On Saturday, Dec 7, 2002, at 05:18 Asia/Tokyo,
<jarkko(_dot_)hietaniemi(_at_)nokia(_dot_)com> wrote:
The "UTF" encoding used by Java's DataOutputStream and DataInputStream
classes
(methods writeUTF() and readUTF()) seems to be a modified form of
UTF-8:
(1) The length of the sequence in bytes is written to the beginning of
a DataOutputStream as a big-endian 16-bit number: e.g. 0x00 0x10
for 16 bytes written.
(Yes, that means that the maximum size is 64 k.)
(2) The \u0000 (Perl \x00} is encoded as 0xc0 0x80, not 0x00 as in
true UTF-8.
(The claimed goal being that no Java string has embedded 0x00
bytes.)
So, "abc\u0000\u0100" would be encoded as the bytes
0x00 0x07 0x61 0x62 0x63 0xc0 0x80 0xc4 0x80
Maybe there are enough Java users in the world to warrant a special
Encode encoding for this format...? Note that you can't probably use
Perl's
UTF-8 routines to read that 0xc0 0x80 without getting a warning,
because that's
a forbidden non-shortest encoding form of 0x00.

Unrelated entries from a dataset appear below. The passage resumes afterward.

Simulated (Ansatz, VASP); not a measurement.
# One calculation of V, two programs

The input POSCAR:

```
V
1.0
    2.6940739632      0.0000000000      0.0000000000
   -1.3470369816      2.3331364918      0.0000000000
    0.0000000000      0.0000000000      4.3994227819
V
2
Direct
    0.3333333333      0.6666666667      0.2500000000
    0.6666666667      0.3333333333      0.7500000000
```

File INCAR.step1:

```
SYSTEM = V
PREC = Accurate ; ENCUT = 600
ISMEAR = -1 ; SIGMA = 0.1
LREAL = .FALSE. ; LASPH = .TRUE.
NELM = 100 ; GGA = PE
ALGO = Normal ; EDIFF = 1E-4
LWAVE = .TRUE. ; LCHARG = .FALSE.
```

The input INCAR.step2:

I don't think JavaUTF should go into Encode main; Java has already
screwed up a lot when it comes to encodings. Confusing Shift_JIS and
cp932 was just one good example.
http://archive.develooper.com/perl-unicode(_at_)perl(_dot_)org/msg01030.html
http://developer.java.sun.com/developer/bugParade/bugs/4556882.html
http://www.ingrid.org/java/i18n/encoding/shift_jis.html
At the same time I do not object to the idea that someone releases
Encode::JavaUTF to implement (en|de)code("JavaUTF", $scalar).
IMHO, this is yet another example how screwed up Java is. After all
these years we no longer trust libc. Will the same thing happen to
Java? Write once and screw up everywhere so keep writing until
everyone is happy? Ugh!
Dan the Encode Maintainer